I think I already know the answer, but can I go that thin with M4 and expect the blade to hold up, or will it just chip? I temper my W2 knives to around 63 hrc (according to the HT data sheet), I'd like to leave the M4 at least that hard. Can you recommend a more suitable geometry for this steel on an 8" chef knife? Will I be able to do any grinding pre HT on this steel, or should I just suffer through doing all the grinding after its hardened? Can this steel be drawn back the way more conventional ones are?
 
With M4 and any air/plate quenching steel, you can take the edge down very thin prior to HT. Not quite what I would call "final dimensions", but very close, as in sub 0.010". Before I started doing my own HT, I sent a petty to Peter's in CPM M4 that had an edge that was about 0.010" with a full flat grind and there were no issues at all. Came back straight and I LOVE that knife. 64HRC is a nice target hardness for CPM M4. Once heat treated, you'll want to grind it to final dimensions, but that won't take long. What I do with all of my kitchen knife steels with alloyed steel is basically grind it to a zero edge (safely without ruining the temper), to where you basically have an edge angle that is formed by your primary grind, which ends up being about 2°-3° per side, depending on spine width and blade height. Then I back that zero edge off with a piece of 220 grit paper to establish a "flat" that just almost reflects light, do my hand sanding, then sharpen.

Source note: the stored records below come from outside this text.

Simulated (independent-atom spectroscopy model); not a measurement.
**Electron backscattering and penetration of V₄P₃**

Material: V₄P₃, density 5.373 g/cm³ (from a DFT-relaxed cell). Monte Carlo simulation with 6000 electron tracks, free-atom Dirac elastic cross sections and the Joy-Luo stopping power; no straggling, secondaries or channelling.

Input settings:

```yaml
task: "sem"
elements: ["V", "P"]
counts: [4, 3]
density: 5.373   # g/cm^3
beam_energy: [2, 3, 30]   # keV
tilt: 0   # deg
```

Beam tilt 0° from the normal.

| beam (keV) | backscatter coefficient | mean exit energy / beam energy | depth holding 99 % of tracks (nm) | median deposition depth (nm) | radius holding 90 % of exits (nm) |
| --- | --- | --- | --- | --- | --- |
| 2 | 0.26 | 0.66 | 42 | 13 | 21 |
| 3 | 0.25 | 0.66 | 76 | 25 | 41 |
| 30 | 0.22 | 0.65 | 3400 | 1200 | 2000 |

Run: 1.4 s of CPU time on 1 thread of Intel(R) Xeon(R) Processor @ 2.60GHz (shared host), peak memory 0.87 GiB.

IMHO, 1/8" is thick for a chef's knife, but it isn't too bad. You can draw back the spine (I assume that is what you meant), but I wouldn't recommend it. It's a chef's knife, not a competition chopper.
 
Thanks for the reply. I agree, 1/8" is thick, I had ordered 3/32, the plate was marked 3/32, but it mic's at .130 or .135. That warehousing snafu really messed with my belt allocation for that "run" I guess you could call it. My main reason for drawing back the spine is actually fairly simple, it's not that I'm worried so much about the blade breaking, but I got sick and tired of screwing around with shimmed tempers and the like. If the spine is drawn back, I can straighten the buggers out cold on an anvil between tempering cycles, and when they're thin and finished, warp is a lot easier to discern, so I can straighten them just by hand at that point. It takes me 5 minutes to draw back the temper, and saves me hours of conventional straightening.